The Russians established settlements along the shores of America, and several companies laid claim to the riches of Alaska. In the 1780s, they began constructing small forts along the Alaskan coastline.
In 1784, an expedition led by Irkutsk merchant Grigory Shelikhov built a fort on Kodiak Island. By the end of the century, it had developed into a thriving fortress with residents and priests who baptized the local Aleuts. At that time, there were barely over 500 Russian settlers. Empress Catherine the Great sent additional settlers – laborers, officials, and clergy. Competition among fur traders culminated in the formation of the Russian-American Company in 1797, which pushed its rivals out of the market.

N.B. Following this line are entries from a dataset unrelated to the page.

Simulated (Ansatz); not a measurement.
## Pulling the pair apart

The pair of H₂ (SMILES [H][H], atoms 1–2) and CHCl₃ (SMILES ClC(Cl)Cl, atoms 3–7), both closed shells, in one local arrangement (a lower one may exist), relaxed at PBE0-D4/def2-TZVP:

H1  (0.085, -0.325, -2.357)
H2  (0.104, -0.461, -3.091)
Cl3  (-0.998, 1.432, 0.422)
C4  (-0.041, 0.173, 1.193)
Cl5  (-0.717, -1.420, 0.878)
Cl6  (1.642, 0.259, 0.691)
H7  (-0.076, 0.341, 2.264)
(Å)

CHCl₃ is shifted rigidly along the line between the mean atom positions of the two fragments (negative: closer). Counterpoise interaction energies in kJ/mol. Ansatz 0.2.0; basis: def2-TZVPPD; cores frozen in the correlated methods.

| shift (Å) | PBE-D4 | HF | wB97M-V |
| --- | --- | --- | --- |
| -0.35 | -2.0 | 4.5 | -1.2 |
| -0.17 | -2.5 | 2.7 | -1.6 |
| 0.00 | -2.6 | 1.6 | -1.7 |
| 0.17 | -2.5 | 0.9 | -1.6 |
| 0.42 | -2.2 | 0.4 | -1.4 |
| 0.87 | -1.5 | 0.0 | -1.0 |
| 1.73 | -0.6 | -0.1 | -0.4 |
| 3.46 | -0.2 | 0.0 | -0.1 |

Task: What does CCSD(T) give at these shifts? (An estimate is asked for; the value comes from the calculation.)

Shelikhov died a wealthy man, and his heirs transformed the Russian-American Company into a local monopoly; the Russian Empire granted it many privileges. Life in Alaska was extreme even by Russian standards, but there were always people who were willing to come – usually, to escape serfdom, taxes, and oppressive masters. One such settler shrugged off the hardships, saying, 'There are no masters in America.'
The Russians established friendly relations with the Aleuts, the most numerous local group, who eagerly adopted new tools, useful European household items, and customs, gradually drawing closer to their Russian neighbors.
In 1799, Shelikhov's close associate Alexander Baranov established a fort in Sitka. Here, the Russians crossed paths with English traders and, more importantly, the Tlingit Indians.
This fierce warrior tribe believed the Russians were encroaching on their land and hunting sea otters within their territory, which was indeed true. Additionally, many Russians married Tlingit women, stoking resentment among the indigenous men. Unlike the British, the Russians also refused to sell firearms to the Tlingits.
Confrontation became nearly inevitable: everyone wanted sea otters, and everyday challenges heightened tensions.
Bloodshed followed. In 1802, the Tlingits attacked, captured and burned down the fort while most of the inhabitants were out hunting, killing nearly all its defenders and ambushing hunting parties in the area. A total of 24 Russians and about 200 allied Aleuts and Eskimos were killed.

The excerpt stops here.